In this tutorial, we will show you how to integrate SageMaker with GitHub. There are some steps that need to be done. We will start with GitHub and the personal access tokens.
Generate a GitHub Personal Access Token
We got to the GitHub account and we click on the Settings.
Then we click on the Developer Settings, then on the Personal access tokens and then on the Generate new token.
Then, on the Note field, we give an explanatory name, we chose the sagemaker, for the expiration date, we chose No expiration, although it is not recommended, then we click on the repo and finally we click on the Generate token.
Once the token is generated, we must copy it and save it.

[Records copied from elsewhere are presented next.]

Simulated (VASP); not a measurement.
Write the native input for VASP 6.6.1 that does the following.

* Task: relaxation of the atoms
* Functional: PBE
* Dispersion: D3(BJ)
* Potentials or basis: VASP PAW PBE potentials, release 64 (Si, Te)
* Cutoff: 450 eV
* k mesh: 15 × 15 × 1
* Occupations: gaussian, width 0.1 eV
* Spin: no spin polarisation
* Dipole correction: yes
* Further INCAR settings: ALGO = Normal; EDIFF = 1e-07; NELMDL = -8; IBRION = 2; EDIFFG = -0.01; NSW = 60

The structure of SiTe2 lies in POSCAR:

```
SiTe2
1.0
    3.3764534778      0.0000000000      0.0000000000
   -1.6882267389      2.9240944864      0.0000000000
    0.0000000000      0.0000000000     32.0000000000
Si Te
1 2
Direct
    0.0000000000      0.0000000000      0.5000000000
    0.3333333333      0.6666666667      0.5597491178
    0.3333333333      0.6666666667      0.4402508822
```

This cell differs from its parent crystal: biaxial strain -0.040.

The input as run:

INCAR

Add a Git Repo to SageMaker
We enter the AWS Console and we go to SageMaker service. Then we go to Notebook and then to Git repositories and we click on the Add repository button.
Then we land on the following page:
We give a name for the AMZ SageMaker Repo, in our case we named it GitHubExample. In the Git Repository URL, we paste the GitHub repo that we want to integrate, in our case was the https://github.com/pipinho13/sagemaker-github-integration.git. Finally, we choose the Create secret, and we enter the name of the secret that we created in the previous step, i.e. sagemaker, the Username is our GitHub email and the Password is the personal secret that we saved earlier during the first step. If everything is OK you should get this message:
We click on the Add repository and the repository appears in Git repositories.
Integrate Git Repo with SageMaker
At this point, we can create a notebook instance that will be linked with our Git Repo. We go to Notebooks -> Notebook instances -> Create notebook instance.
We give an arbitrary name to our Notebook instance, in our case PredictiveHacks and under the Git repositories section, we choose the repository that we just created, the GitHubExample.
Once the Notebook instance is created, we can click on the Open Jupyter Lab.
As we can see, the GitHub repo is integrated and the README.md file appears in our notebook.
Let’s create a new Jupyter Notebook that we will push to the Git Repo. We have created a simple notebook called MyExample.ipynb.
Push to GitHub
Under the Git section on the left, we hover on the file and we click on the plus button.
Finally, it asks us to add the name and the email and we are done. Then we can go to the History section, to see the changes.
If we want to push these changes to the GitHub repo, we click on the circled button that we show below.
Finally, if we go to the GitHub repo we should see the Jupyter notebook.
Close the Notebook Instance
Do not forget to close the Notebook instance since you get charged as long as it is running.
The Key Takeaway
Whenever we work on Data Science projects, it is important to keep track of the changes by using version control. With SageMaker we are able to integrate GitHub and GitLab with our projects.